I assume there might be a problem with the way I am using the shared memory, but I really can’t see what is wrong, especially because the CUDA environment does NOT return any runtime error.
I compiled my program with nvcc -m 64 -arch compute_13 -code sm_13 -o post post.cu. My machine runs Fedora 10 (x86_64) with gcc 4.3.2 on an Intel i7 (2.67GHz) with 6GB of RAM and two GPUs: a GeForce GTX280, which is running the display, and a Tesla C1060. I am using the 2.2 toolkit with the 185.18.08 driver from the NVIDIA website. I attached the complete program file for reference.
I would gladly appreciate any hint. Thanks for your time! post.zip (1.28 KB)

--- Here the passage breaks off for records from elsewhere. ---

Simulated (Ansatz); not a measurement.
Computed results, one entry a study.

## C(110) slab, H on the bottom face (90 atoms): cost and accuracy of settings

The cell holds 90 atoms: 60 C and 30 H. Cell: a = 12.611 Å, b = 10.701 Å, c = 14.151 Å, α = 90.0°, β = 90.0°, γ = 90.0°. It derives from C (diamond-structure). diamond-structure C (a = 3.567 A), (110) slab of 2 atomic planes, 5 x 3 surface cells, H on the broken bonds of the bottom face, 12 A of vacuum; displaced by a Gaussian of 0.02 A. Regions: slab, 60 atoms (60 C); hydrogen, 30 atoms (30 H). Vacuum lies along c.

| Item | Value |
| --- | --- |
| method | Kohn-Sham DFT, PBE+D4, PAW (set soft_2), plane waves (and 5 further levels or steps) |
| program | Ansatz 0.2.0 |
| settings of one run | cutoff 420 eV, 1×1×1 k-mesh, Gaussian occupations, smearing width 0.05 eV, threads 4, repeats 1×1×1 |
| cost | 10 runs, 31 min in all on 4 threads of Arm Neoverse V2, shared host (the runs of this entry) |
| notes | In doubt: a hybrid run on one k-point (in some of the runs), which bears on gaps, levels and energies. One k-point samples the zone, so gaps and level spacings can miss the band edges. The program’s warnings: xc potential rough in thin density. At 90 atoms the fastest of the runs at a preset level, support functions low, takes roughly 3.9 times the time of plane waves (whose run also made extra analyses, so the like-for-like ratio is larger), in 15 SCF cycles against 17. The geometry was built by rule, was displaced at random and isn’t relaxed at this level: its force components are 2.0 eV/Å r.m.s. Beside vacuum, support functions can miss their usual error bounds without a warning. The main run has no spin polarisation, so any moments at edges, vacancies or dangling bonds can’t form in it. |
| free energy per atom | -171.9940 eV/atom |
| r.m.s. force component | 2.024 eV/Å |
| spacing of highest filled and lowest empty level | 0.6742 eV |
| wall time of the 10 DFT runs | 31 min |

I ran my application on devices in physically different machines, and it always failed the same way. So, I decided to pick up cuda-gdb and try debugging my kernel. I manually went through each single line, and when I ran line 69 the terminal running cuda-gdb halted beyond any hope of restoration (Ctrl-C wouldn’t work).
Am I using any software / hardware configuration (described in my previous post in the thread) known as being unstable? I tried many different CUDA applications, but all the ones that involve shared memory always failed on me. So, I am wondering if there could be a driver configuration error in all my machines (all Fedora 10, driver version 185.18.08) …
Thanks for answering, I really appreciate your attention to this matter.
If you comment line 99 (which is useless) and valgrind / memcheck the program, no memory errors are found:
cuda-dbg (program compiled WITHOUT -deviceemu) shows that the arrays are correctly inited and accessible before line 69, is that the behavior we expect if the pointers are pointing to nonsense areas? I tried to substitute lines 69 and 70 with constant value assignments (as in lfx[threadIdx.x] = 6;). Right after executing line 69, calling the debugger function print lfx[0] (for thread 0) reports an assigned value of 5.3671573228516165e-315. If I change all the declarations (both device and host) from double to float print lfx[0] has the correct value of 6, but the application still fails to perform operations (sums) on the shared memory.
I am really clueless about what is going on. The SDK examples run without reporting any errors, so apparently only my programs are faulty, but even the simplest program behaves incorrectly… is there any way to check whether the toolkit / driver install is sane? (but the SDK examples compiled, so I am puzzled).